Question to the community: One of the features we...
# general
h
Question to the community: One of the features we're looking at for 2.0 is not requiring so much BUILD file boilerplate. For example, we can infer dependencies in most cases by analyzing import statements, and sometimes we can even infer the targets themselves (for example if you do
./pants binary path/to/main.py
we know what you mean even if there is no `python_binary`target). See https://bit.ly/3d3wHq1 for more detail. How valuable would you find such a feature on a scale of 1 (not at all valuable) to 5 (extremely valuable)?
w
the semantics would be to match the
import
semantics of the language as closely as possible: so if you import something, it’s a dependency.
taking python as an example, it would be as if “all source root entries” are pythonpath entries. the main difference from python imports is that we would likely not rely on “ordering” the way that the pythonpath does, and instead require that a dep be explicitly specified if there was more than one source of it.
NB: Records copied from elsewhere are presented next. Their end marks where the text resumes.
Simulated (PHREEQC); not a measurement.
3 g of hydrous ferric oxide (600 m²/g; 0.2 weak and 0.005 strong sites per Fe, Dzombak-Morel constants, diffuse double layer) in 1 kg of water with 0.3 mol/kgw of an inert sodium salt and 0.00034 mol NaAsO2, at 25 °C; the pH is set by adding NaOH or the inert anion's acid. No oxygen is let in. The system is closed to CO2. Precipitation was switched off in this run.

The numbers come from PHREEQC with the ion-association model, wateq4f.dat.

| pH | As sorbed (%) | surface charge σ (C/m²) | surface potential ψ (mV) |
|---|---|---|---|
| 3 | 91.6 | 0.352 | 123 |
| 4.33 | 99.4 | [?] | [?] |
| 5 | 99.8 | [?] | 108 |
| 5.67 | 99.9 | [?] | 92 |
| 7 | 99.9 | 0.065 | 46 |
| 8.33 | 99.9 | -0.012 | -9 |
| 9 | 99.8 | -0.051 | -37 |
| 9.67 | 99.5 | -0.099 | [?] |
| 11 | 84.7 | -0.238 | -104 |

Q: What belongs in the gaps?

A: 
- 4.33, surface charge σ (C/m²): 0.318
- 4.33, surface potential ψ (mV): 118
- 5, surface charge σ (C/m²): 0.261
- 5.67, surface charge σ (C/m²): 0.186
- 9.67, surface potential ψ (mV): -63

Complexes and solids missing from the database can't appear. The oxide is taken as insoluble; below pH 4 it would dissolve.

so very minimal magic: if you understand your language’s imports, you understand the behavior.
a
seems nice, but i've seen enough edge cases in building our BUILD file autoupdate tooling that i'm skeptical it could be done in a manner that was performant in large repositories, and i'd be worried about the potential edge cases
w
that’s part of the reason we’ve been pushing on pantsd. relatively little needs to be kept warm in memory to get equivalent performance to having BUILD files on disk
a
like, wouldn't this mean that to run
./pants dependees
etc., pants would have to essentially parse every line of python in the repository, install every possible third party dependency, and generate all generated code? cacheable, sure, but...
w
@astonishing-jelly-60479: re: 3rdparty code: no, see https://github.com/pantsbuild/pants/pull/10025 for how that works
for dependees, yes. but “parsing every line of python code” is similar to “parsing every BUILD file”
cheaper even, because BUILD files are interpreted
a
ah, i would've thought that BUILD file parsing would've been something that was either done in native code or would eventually be done in native code
the dependency inference code is interesting i suppose but sounds painful at scale if every package has to have its entrypoint specified... though i guess we could autogenerate that from the tooling we have now
w
every package has to have its entrypoint specified
what do you mean?
a
if you have to specify
module_mapping
for every python requirement you bring in
w
if the import doesn’t match the name of the requirement, yea.
but that’s a one time cost per dependency that saves per usage
a
fair
h
Plus we (Toolchain) may offer an API that generates that mapping for you
Apart from performance are there other reasons you might prefer mostly-autogenerated checked-in dependencies in BUILD files over inferred deps at pants runtime?
c
You say that in ”most cases” you could infer. Would it be clear when it can't? That's my main worry as a user many exceptions to the rules
Apart from that concern I'd be interested in this
👍 1
a
it sounds like it'd be great for new projects, but i'm worried about migrating to it. it'd be a decent adjustment for users, and we've invested a lot of energy in building a CI system around pants' quirks, avoiding any kind of persistent caching due to inadequate or incorrect fingerprinting in prior versions or in certain codegen plugins, etc., and having a choice between a shared cache/background daemon versus long startup times and parsing python files with all of the myriad edge cases that brings makes me a bit nervous. on its own, probably not a big deal. as one more thing that's changing with a v2 migration, it's stressful.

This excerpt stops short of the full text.